Louis Henry Sullivan, FAIA
Year Awarded: 1944
Born: September 03, 1856; Boston, USA
Died: 1924; Chicago,USA
Quote
Form follows function.
Projects
1914: Merchants' National Bank, Grinnell, Iowa
1908: National Farmer's Bank, Owatanna, Minn.
1904: Schlesinger-Mayer Building (later the Carson, Pirie,
Scott and Company Store), Chicago
1895: Guaranty Building (now Prudential Building), Buffalo,
N.Y.
1894: Stock Exchange Building, Chicago
1893: Transportation Building, World's Columbian Exposition,
Chicago
1891: Wainwright Building, St. Louis
1890: Auditorium Building (with Dankmar Adler),
Chicago
Biography
When his parents moved from Boston to Chicago in 1872, Louis
Sullivan remained behind to study architecture at the Massachusetts
Institute of Technology; he was only 16 years old. He had graduated
from high school a year early and passed a series of examinations
in order to skip the first two years of studies at MIT.

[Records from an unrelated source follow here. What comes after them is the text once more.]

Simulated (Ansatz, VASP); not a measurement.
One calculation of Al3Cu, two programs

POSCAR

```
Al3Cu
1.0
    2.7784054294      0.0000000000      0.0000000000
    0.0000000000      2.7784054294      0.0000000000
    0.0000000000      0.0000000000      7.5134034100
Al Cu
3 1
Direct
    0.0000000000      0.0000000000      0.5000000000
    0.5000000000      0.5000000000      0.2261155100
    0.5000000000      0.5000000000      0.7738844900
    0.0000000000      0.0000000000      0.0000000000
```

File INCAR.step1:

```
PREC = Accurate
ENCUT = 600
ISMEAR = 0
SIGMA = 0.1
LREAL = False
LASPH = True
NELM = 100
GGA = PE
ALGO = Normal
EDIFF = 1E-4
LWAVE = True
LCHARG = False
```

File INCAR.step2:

He left MIT after one year and moved to Philadelphia to work in the
offices of Frank Furness and George Hewitt. Because of the 1873
depression, the firm had very little work, so Sullivan was let go.
He moved to Chicago and worked with William LeBaron Jenney for one
year. Then he moved to Paris to study at the Ecole des Beaux-Arts
for a year; he quit the school and returned to Chicago before he
was 18 years old.
In Chicago, Sullivan worked for Jenney, participating in the
building boom that came about after the 1871 Great Chicago Fire. He
also worked for John Edelman as a draftsman. In 1879 he joined
Dankmar Adlers office and one year later became a partner,
forming the firm that he would remain with for four more years,
working on city buildings and designing skyscrapers.
After the partnership ended in 1895, Sullivan moved to working on
small banks and commercial buildings in little towns throughout the
Midwest. The split from Adler, as well as a change in architectural
trends away from the Chicago style toward the Beaux-Arts style, led
to a slow decline in Sullivans career.
During this period, Sullivan wrote Kindergarten Chats and
Autobiography of an Idea. He advocated the need for a human
connection to nature in architecture, as well as both the
imaginative and functional expression he deemed necessary in good
design.
Sullivan was considered the father of Modernism and a key member of
the Chicago School. Largely responsible for the development of the
skyscraper as the distinctive American building type, he is also
known as an important mentor to Frank Lloyd Wright.